# Integral Trouble

1. Aug 27, 2005

### laker88116

$$\int ln(2x+1)dx$$

So far I know that I need to use integration by parts, I let $u= ln(2x+1)$ and so $du= \frac {dx}{2x+1}$. Also, I said $dv= dx$ and $v=x$.

So then plugging this into the equation for integration I get:

$$xln(2x+1) - \int \frac {2x}{2x+1}dx$$

Then I determine that I need to do integration by parts again on the latter half of the function. So, for $\int \frac {2x}{2x+1}dx$, I let $u= 2x$ and so $du= xdx$. Also, I said $dv= \frac {dx}{2x+1}$ and $v= \frac {ln(2x+1)}{2}$.
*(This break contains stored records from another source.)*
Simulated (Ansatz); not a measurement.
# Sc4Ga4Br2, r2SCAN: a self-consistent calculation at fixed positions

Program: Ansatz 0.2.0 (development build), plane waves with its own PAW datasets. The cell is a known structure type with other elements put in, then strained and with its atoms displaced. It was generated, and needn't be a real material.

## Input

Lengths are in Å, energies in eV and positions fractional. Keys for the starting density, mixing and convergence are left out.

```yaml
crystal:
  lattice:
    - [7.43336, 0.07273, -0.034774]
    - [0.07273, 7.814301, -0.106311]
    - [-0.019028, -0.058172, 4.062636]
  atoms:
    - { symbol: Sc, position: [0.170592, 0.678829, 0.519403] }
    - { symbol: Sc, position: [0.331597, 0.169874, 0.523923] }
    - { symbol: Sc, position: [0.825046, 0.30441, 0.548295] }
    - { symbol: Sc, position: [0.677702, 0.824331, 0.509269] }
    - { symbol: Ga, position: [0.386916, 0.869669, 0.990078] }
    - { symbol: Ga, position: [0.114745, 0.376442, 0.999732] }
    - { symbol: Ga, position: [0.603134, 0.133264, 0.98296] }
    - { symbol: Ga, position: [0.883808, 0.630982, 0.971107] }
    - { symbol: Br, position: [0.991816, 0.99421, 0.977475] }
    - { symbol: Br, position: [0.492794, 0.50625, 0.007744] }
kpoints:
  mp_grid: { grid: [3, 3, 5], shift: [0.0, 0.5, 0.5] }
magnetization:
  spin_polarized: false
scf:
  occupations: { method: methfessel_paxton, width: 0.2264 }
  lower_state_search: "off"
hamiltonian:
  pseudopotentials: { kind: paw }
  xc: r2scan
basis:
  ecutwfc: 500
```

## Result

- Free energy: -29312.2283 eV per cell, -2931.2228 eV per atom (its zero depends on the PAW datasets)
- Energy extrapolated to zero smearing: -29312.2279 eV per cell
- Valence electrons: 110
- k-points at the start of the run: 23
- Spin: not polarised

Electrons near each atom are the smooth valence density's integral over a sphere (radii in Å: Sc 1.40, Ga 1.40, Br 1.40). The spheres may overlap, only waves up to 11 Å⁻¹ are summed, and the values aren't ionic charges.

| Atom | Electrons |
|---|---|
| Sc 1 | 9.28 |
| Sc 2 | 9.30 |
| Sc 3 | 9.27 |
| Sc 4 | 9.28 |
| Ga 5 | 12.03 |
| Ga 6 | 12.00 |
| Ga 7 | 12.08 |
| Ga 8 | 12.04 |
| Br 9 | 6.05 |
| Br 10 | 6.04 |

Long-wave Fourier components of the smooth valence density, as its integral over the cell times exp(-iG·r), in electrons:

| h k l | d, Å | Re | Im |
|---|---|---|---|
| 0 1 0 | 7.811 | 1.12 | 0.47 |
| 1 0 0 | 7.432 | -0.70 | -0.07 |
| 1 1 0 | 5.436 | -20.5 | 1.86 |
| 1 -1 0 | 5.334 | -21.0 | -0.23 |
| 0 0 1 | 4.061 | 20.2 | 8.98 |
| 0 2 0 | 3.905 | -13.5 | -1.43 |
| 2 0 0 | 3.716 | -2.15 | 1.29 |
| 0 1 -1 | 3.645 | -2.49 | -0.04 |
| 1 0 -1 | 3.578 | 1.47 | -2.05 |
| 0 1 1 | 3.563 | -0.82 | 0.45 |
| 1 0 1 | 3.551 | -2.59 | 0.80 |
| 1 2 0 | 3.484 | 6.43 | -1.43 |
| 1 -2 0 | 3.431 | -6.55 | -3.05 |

So then plugging this into the equation for integration I get:

$$\int \frac {2x}{2x+1}dx = xln(2x+1) - \int ln(2x+1)dx$$

Now, I have like terms so I say that:

$$\int ln(2x+1)dx = xln(2x+1) - [xln(2x+1) - \int ln(2x+1)dx].$$

I am not sure where I made an error here. Any help is appreciated.

2. Aug 27, 2005

### Galileo

Oi, so complicated >_<

You don't have to integrate by parts again. You can split the fraction like:

$$\frac{2x}{2x+1}=1-\frac{1}{2x+1}$$

But even simpler is first solving:

$$\int \ln x dx$$
then the integral should be a piece of cake. The straight way to Rome is not always the shortest, nor the easiest to follow.

3. Aug 27, 2005

### iNCREDiBLE

$$\int ln(2x+1)dx = xln(2x+1) - \int \frac {2x}{2x+1}dx = xln(2x+1) - \int 1 - \frac {1}{2x+1} dx$$

4. Aug 27, 2005

### laker88116

Wow, how did I miss that, thanks so much.

5. Aug 27, 2005

### Hurkyl

Staff Emeritus
Anyways, as to the actual method you implemented, your second integration was simply undoing the first integration by parts you tried. That's why you got a useless result at the end.

6. Aug 27, 2005

### Hurkyl

Staff Emeritus
It's not productive to do the problem for the person asking for help. (especially when you do it wrong!) Fortunately, the poster had already figured it out from the hints!